Demisexuality (original) (raw)

Hi there,
name's Oscar. I've recently found out about demisexuality and I feel better to know that I'm not the only one. I'm 21 and I haven't had a girlfriend or sex, but sure I've hooked up, made out with some girls. The point is, I'm not "unsocial" or "shy". I have plenty of friends, familty. I go out, have parties, meet people, work with others, make plans with my friends...
I like girls but in some way I don't get interested in them. It's kind of weird, it's not I don't feel the attraction. I can tell that a girl is pretty and hot, but I don't desire them or want to do... anything with a stranger, even if she's superhot.
As for everyone here, I guess, my familiy and friends push me: "haven't you a girlfriend yet?" "why don't you like her?" "why won't you go and talk to that girl?". But I don't want to. I've only felt interested in two or three girls in my life.

When I'm with my friends (boys), they're all the time like "hey, that girl is hot!" or "dat ass!" or "come on, let's go meet girls". And when they talk about sex, I always remain silent. When I meet a girl, I don't see her as a... girl, but as a person. I usually wanna talk to her, get to know her, just that, play nice. I feel more interested in the person than in her body. But nowadays even girls lost interest in you if you don't act like you wanna bang them.

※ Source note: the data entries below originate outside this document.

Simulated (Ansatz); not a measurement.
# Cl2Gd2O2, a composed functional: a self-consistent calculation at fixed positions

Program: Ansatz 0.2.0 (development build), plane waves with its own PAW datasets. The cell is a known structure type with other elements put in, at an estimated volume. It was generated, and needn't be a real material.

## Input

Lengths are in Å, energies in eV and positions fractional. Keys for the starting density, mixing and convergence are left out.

Unlike other demisexuals, sex isn't completally unpleasent to me. I mean, I like sex, I wouldn't care having one-night sex or hooking up. I don't necessarily need to be in a relationship or "get married". And I it's not like I want to find a "special and unique girl" for the first time. But I need to trust the girl, I need to feel the connection, I must care about her and feel that she cares about me. I need to know that I'm not only a toy to her. Otherwise I can't do it, I don't like it.

Furthermore, observing my friends and other people, I see how, for sex, they lie, be selfish, arrogant, hypocrite, false, or they betray their principles or promises, and I think that society is over-sexualized and obsessed with it... Sex usually brings out the worst of people. Hence, it gets hard for me to trust other people, especially girls.

I've fallen in love with 2 girls. Love is important to me, more than anything. It has affected me significantly and changed me over the years. The first one I loved never even looked at me. I got to hook up with the second, but then I had to give it up because she felt nothing and I felt sick. It's very hard for me to find someone special, but even when I do and we like each other, she feels nothing and treats me like a toy, uses me to get fun. I hate being with someone who feels nothing for me. I don't need "love", but just some affection, connection, feeling.

To conclude: for a long time I felt bad for being alone and not doing what others do (find a partner, having sex). Now I embrace what I am, I'm a lonely wolf. I don't need to do something I don't want to. Parhaps I find someone someday, but most likely not. Even if I did, she would have to accept what I am and my lack of experience. At least, thanks to my loathing for sex, I've been able to focus on my job, my studies, my hobbies and I feel that my life is something more than just eat, sleep, sex and party, like for most of people.